“And here may I speak of what may be written about you? Never be either elated by good notices or dejected by bad ones. If you have failed in a part you will be quite aware of the fact, and to be told so in print, although a little humiliating, is something which the greatest actors have had to put up with, so why worry? If you have been savagely attacked take it philosophically. To be praised of course is very pleasant, but only get really excited about it if the writer of a good notice is someone on whose opinion you set great score. A certain section of these gentlemen endeavour in their notices to be thought extremely clever themselves (Kenneth Tynan perhaps?) and, this being so, only the minority are to be taken as profound and unbiased experts.”
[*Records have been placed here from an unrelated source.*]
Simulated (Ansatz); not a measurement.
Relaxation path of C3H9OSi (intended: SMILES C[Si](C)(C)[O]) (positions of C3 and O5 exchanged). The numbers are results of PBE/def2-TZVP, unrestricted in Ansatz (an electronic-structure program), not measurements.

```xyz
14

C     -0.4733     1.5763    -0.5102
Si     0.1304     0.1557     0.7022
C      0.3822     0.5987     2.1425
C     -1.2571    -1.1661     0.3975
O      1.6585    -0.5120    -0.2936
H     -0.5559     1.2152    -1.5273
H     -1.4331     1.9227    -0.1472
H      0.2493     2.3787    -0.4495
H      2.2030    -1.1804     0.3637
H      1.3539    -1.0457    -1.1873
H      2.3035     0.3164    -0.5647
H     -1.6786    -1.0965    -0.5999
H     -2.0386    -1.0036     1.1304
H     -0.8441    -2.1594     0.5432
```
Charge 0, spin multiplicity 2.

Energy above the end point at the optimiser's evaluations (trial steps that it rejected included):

Admittedly Seymour Hicks here is discussing performance, and as a stage performer I have always been fortunate enough to have been treated kindly by the critics but, as a playwright, that is an entirely different matter. I have had two plays put on in London and twice the critics with hardly an exception have given the play a thorough mauling so I think I know how an actor would feel getting the same treatment. I am writing this after my previous remarks about the actress playing Mrs Barrie in the movie “Finding Neverland”. Stage performances are ephemeral: if you’re bad in a play it can be for the most part forgotten, certainly never resurrected; film unfortunately is not and if you have been pretty rotten it is there for keeps. I was never much good at acting for film until very very late in life when I was cast as a murdering paedophile in a BBC docu-drama “The Lost Boys”. Fortunately all the parts I had in film and television up to that point were small so did not attract the attention of any critic, clever or otherwise.
Things got so bad with the critics that at one point The Royal Court in London threatened to ban them from the theatre. This set up howls of outrage and cries of depriving journalists of their livelihood. What do critics think they do in turn when the boot is on their foot? Those who have read my autobiography “No Official Umbrella” will know a whole chapter is devoted to my play “The 88” which was produced at The Old Vic thirty years ago. It took fourteen years after completion for it to be produced and it came off in fourteen nights thanks to the critics. And was it the play that was at fault? Was it really as bad as they made it out to be? Judging by audience reaction I would say not, but it was most certainly the subject t matter they took objection to – this was not fair on the play itself and, as Douglas sometimes reminds me, even after thirty years it still hurts.